VAT News

What “benefits” does your charity offer to Supporters?


Preparing for my next VAT training event to deliver for WCVA I came across yet another example where a charity should have ensured it had properly thought through the VAT implications of its fund raising plans. This very recent case decision released last week dealt with the VAT treatment that HMRC believed should have been applied by The Serpentine Trust in London to monies received from supporters in exchange (as HMRC regarded anyway) for a mixed bag of benefits supplied in return for the “donations”.

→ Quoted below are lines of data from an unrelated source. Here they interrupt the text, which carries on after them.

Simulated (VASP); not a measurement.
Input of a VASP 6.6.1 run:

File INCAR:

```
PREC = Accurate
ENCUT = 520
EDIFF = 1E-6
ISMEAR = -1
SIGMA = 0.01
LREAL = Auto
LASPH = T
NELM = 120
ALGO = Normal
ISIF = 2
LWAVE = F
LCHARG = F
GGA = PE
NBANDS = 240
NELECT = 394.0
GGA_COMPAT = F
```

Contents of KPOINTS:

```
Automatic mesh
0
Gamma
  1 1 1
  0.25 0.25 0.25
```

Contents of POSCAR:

This will be a situation familiar to many charitable arts, cultural, environmental bodies as they look to engage support from benefactors. Each “benefit” offering may in itself seem small:

  • Free invitations to private viewings or performances
  • Advance notice to purchase tickets for events or in this instance limited edition prints
  • Priority bookings on events
  • Acknowledgement of being a benefactor or supporter in publications or on line media

The difficulty from the VAT perspective is that if it can be seen that there is a specific and measurable consideration which has to be paid in order for the donor to receive these benefit packages, then we walk straight into the basic VAT rule of making a supply for a consideration. If that supply is deemed to be standard rated then VAT at 20% needs to be accounted for on that “donation”.

The Serpentine Gallery was assessed by HMRC for £171,067 of missed VAT on income from the various Supporter Schemes which it operated and whilst it appealed against this assessment, that appeal was unsuccessful in the VAT First Tier Tribunal.

The admission to the art gallery, run by the registered charity, is normally free but the income assessed for VAT came from the operation of various supporter, patron or benefactor schemes where the supporter must pay a stated amount and then becomes entitled to a specified list of benefits.

The Charity tried various arguments to support its position that it made no supply to any benefactor arguing that:

  • The benefits provided to supporters were de minimis with the effect that the benefits were not actually provided for the payments made by the supporters or,
  • If that argument was not successful – that only part of the payment made by the supporter was actually for the benefits element so only that small element had to have VAT accounted for on it.
  • A third argument was also presented that if all the payment was regarded as consideration for the benefits provided then they should be able to separate the payment against those benefit elements that were zero rated for VAT purposes or even VAT exempt and only have to apply VAT to the standard rated values.

In all three aspects the charity was unsuccessful and left considerably out of pocket as a result.

VAT Law states: VATA 1994, S 5:

“(2) (a) supply in this Act includes all forms of supply, but not anything done otherwise than for a consideration.”

Simply calling an amount of money a “donation” is not sufficient to take it outside the scope of VAT if HMRC would perceive that the monies paid directly links to benefits (supplies) that the charity is making to the body paying them that money.

I’m sure our clients in the charity sector often think my constant desire to check their fundraising plans from the VAT perspective BEFORE they start them is an unnecessary management step – but every time I see such a case as this and its painful financial outcome it re enforces the need to be proactive on the VAT side – VAT certainly came back to bite The Serpentine Gallery.